ABBYY Robotic Information Capture applies machine learning to capture

Back in the SDK track at ABBYY Technology Summit, I attended a session on “robotic information capture” with FlexiCapture Engine 12, with lead product manager Andrew Zyuzin and director of product marketing Semyon Sergunin showing some of the automation classification and data extraction capabilities powered by machine learning. Traditional enterprise capture uses manually-created rules for classification and data extraction to set up for automated capture: a time-consuming training process up front in order to maximize recognition rates. At the other end of the spectrum, robotic process automation uses machine learning to analyze user actions, and create classification and extraction algorithms that can be run by robots to replace human operators. In the Goldilocks middle, they position robotic information capture as a blending of these two ideas: the system is pre-trained and processes standard documents out of the box, then uses machine learning to enhance the recognition for non-standard documents by analyzing how human operators handle the exceptions. Although I’m not completely aligned with their use of the term robotic process automation since RPA is not completely synonymous with machine learning and also isn’t limited to capture applications, I understand why they’re positioning their ML-assisted capture as robotic information capture as a middle ground between traditional capture and ML-assisted RPA.

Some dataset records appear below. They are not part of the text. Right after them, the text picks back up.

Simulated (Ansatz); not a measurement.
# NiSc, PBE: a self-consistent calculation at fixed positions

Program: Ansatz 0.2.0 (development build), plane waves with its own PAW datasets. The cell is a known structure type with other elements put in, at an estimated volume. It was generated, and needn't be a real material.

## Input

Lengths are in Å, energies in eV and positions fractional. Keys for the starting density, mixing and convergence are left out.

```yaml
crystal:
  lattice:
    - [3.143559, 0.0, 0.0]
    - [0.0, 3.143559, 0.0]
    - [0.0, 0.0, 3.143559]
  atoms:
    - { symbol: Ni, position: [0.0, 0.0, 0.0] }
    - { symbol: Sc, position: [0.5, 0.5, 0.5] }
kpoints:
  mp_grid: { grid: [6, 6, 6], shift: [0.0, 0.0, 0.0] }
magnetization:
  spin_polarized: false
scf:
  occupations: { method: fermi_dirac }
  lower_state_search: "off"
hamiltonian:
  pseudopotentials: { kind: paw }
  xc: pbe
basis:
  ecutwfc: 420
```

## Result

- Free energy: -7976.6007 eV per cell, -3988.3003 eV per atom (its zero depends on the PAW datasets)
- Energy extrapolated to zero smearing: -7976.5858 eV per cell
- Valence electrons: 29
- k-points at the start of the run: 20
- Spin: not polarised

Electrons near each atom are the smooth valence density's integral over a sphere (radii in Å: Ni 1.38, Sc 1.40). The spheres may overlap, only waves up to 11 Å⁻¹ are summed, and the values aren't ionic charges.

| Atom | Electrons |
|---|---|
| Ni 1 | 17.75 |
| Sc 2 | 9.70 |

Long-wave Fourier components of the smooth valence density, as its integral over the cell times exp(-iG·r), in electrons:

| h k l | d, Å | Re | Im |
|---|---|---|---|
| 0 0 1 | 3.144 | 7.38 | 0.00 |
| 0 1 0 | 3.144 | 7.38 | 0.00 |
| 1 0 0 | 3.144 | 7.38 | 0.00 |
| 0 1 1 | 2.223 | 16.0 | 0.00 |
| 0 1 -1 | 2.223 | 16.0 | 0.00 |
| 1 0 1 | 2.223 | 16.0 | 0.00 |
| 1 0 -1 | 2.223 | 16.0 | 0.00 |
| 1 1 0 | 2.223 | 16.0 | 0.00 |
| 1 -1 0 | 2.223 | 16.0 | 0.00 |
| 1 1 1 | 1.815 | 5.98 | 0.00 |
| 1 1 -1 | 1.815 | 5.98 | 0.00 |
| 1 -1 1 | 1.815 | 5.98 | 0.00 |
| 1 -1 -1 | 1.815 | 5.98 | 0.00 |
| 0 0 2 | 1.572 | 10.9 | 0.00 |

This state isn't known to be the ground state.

We saw a demo of this with invoice capture: a PDF invoice was processed through their standard invoice recognition, detecting vendor name and invoice number, but the wrong number was picked up for the total amount due to the location of the field. This was corrected by a user in the verification client, and the information of where to find the total was analyzed for retraining and fed back to the recognition model. The user doesn’t know that they’re actually training the system — there’s no explicit training mode — but it just happens automatically in the background for continuous improvement of the recognition rates, gradually reducing the amount of manual verification. After the training was fed back, we saw another invoice from the same vendor processed, with the invoice total field properly detected.

Although I think that most technology is pretty interesting, this is the first thing I’ve seen today that made me say “cool!”

Zyuzin also walked us through their advanced classification, which can classify documents without any development based on large data sets of typical document types such as invoices, cheques, and drivers licences; automatic classification is important as the front end to recognition so that the correct recognition techniques and templates can be applied. Their advanced classification uses both image and content classification, that is, determines what type of document it is based on how it looks as well as the available text content. He showed us a demo of processing a package of mortgage documents, where there is a large number of possible documents that can be submitted by a consumer as supporting documentation; most of the documents were properly classified, but a few were unrecognized and required a quick setup of a new document type to train the classifier. This was more of a manual training process, but once the new document class was created, it could be applied to other unrecognized documents in the package.

3 thoughts on “ABBYY Robotic Information Capture applies machine learning to capture”

  1. Hi Sandy, yes using ML to train document recognition is actually cool, but we at Papyrus Software have been doing that for over ten years!!! Using a ‘golden set’ to train the basis is not new at all because that we have been doing since 1997. The interesting solution is to continuously train capture based on user feedback which many refer to today as ‘deep learning’. Papyrus Capture is capable of automatically assigning document classes and variants based on the document variations. We also use ABBYY components for OCR so I am not saying these are bad solutions but they are most certainly not leading edge.